[WikiEN-l] Deletion policy needed

Ray Saintonge saintonge at telus.net
Fri Oct 17 19:11:33 UTC 2003

Jimmy Wales wrote:

>Erik Moeller wrote:
>>Maybe. But ballot stuffing isn't our only problem and there are
>>reasonable ways to detect it. Sysops not having clear directions
>>what to do is the other problem. Some delete when there is a 2/3
>>majority, some do not delete when the author of the page
>>protests. It is absolutely important that everyone can follow the
>>same standard, and I think the most reasonable course of action is
>>for Jimbo to set such a standard.
>Yes, I think that's right.  On this narrow question, i.e. given the
>way we are voting now, what constitutes a threshold for action, we can
>all agree that it's very important that we have some sort of standard,
>while leaving open the possibility that over time the details of the
>standard might need to change, or that we might change the entire
>process in fundamental ways.
There seems to be a whole industry developing in the VfD issue. 
 Personally, I don't waste much time there.  My view on deletions is 
that as long as there is reasonable doubt, it should stay.  Any 
percentage based threshhold is bound to be arbitrary.

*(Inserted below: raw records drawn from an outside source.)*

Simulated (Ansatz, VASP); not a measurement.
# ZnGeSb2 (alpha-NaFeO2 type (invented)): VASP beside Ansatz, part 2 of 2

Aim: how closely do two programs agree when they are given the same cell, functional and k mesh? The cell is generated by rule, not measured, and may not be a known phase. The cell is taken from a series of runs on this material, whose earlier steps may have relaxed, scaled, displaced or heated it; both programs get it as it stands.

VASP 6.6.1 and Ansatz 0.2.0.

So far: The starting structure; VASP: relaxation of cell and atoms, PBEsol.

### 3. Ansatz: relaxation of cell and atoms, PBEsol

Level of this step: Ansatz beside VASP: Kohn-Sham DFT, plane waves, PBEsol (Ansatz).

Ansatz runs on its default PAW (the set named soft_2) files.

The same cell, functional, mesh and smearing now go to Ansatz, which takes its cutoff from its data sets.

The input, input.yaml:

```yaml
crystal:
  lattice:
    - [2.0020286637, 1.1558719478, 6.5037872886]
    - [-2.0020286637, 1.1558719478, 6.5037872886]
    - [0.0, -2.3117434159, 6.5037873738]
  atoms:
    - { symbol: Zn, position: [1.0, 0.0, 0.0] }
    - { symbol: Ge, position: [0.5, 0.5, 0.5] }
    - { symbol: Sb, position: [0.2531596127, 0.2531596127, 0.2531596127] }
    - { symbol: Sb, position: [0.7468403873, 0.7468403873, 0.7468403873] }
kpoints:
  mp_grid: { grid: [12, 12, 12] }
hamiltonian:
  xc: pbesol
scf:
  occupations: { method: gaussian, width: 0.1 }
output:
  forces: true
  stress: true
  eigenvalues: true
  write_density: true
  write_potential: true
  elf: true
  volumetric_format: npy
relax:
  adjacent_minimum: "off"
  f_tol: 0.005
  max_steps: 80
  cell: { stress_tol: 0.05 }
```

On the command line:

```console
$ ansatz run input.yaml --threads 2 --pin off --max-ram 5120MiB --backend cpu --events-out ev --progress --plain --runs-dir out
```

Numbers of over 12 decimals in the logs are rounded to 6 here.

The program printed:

Voting there is one big time-waster!  Yesterday (Oct. 16) there were 11 
items added to the list.  If I am to give an informed vote on any of 
these, I need to go to and read the article.  If that only takes an 
average 5 miniutes per article that's 55 minutes, much more on some 
other days.

There's also the [[Wikipedia:Pages needing attention]].  I often suspect 
that it's there for people who want somebody else to do their work for 
them.  A person who puts something there on an unfimiliar topic should 
perhaps try to clean one up about something that he knows better.

>As such, while I'm sympathetic to the notion of excluding votes from
>mysterious users who have only edited 1 time, I think that unless it's
>a huge huge problem, we can safely ignore it.
I agree

>(Indeed, although I don't condone people making multiple accounts in
>order to cheat on a vote -- I would consider that as coming very close
>to a bannable offense, and certainly it's bannable if continued after
>warnings, etc. -- I *also* think that if someone is willing to go to
>that much effort, we should try hard to see if there's something we
>aren't seeing, something that can be accomodated.)
Certainly.  If the amount of attention paid to any kind of cheating (not 
just voting) is out of proportion to its occurence, preventing it wastes 
a lot of time for no significant benefit.  If the margin of victory in a 
vote is wide, a few cheated votes are of no significance.  If the margin 
of victory is very small, we have a divided community whose problems 
won't be solved by tracking down those few cheated votes that would 
reverse the result.  The unnecessary tracking down of cheaters runs 
contrary to the presumption of good faith.